BRUSSELS (Reuters) - EU governments and the European Parliament drew years of wrangling over security forces’ use of airline passenger data toward a close on Friday by agreeing to a compromise deal with the legislature.
The dispute over the retention and sharing of passenger name records -- PNR -- became a shibboleth in Brussels. As drafts were batted to and fro, PNR defined arguments between protecting people’s privacy and protecting people from terrorism.
Islamist attacks in Paris this year, in January and last month, lent impetus to France and other governments to press the EU parliament to relent. German lawmakers in particular have been wary of mass data collection, recalling historic abuses and new revelations about U.S. surveillance. However, a new proposal from legislators this week won interior ministers’ backing.
“The compromise agreed today will enable the EU to set up an effective PNR system which fully respects fundamental rights and freedoms,” said Etienne Schneider, the Luxembourg minister who chaired the council of 28 governments in Brussels on Friday.
Timothy Kirkhope, the member of the European Parliament who has steered the legislation, said he would recommend its adoption in committee. The final step will be a plenary vote, though agreement among the main parties should limit surprises.
“This is a good agreement that will deliver an effective tool for fighting terrorism and serious crime,” Kirkhope said. “This has always been a careful balancing act to ensure the system was proportionate to the risk that we face.”

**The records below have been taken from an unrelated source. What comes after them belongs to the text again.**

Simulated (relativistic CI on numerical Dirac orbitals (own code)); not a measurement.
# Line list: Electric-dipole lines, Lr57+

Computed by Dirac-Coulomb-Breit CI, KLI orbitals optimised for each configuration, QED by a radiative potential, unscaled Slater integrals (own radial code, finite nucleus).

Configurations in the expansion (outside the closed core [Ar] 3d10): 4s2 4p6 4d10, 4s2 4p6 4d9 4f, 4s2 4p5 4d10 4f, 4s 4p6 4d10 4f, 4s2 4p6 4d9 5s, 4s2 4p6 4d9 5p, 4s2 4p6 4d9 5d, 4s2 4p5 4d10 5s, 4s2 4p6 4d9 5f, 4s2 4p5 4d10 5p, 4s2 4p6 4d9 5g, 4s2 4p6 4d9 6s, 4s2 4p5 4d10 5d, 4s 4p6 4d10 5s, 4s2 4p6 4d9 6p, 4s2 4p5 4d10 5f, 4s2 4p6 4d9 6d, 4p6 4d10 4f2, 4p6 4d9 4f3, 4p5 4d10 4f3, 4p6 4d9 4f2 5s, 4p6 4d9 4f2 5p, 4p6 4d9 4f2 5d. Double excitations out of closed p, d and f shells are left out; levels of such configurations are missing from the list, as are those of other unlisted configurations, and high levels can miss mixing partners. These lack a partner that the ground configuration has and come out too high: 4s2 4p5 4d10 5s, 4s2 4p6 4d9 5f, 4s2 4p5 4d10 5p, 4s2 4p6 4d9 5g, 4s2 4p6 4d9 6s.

The deal foresees data being available to other countries’ security agencies for six months and stored and available under stricter rules for a further 4-1/2 years. France wanted a year’s easy availability and parliament just three months.
A French call for the rules to apply not only to flights to and from non-EU countries but to internal European Union flights was left in the deal as an option. But French Interior Minister Bernard Cazeneuve said he was satisfied, since all 28 states had pledged to implement the option of collecting internal flight data.
PNR includes name, travel dates, itinerary, ticket details, contact details, travel agent, means of payment, seat number and baggage information. Many police forces already collect it and many European states share it with each other and with countries outside Europe. But the lack of a common EU system, including data formats, has been seen as hampering European security.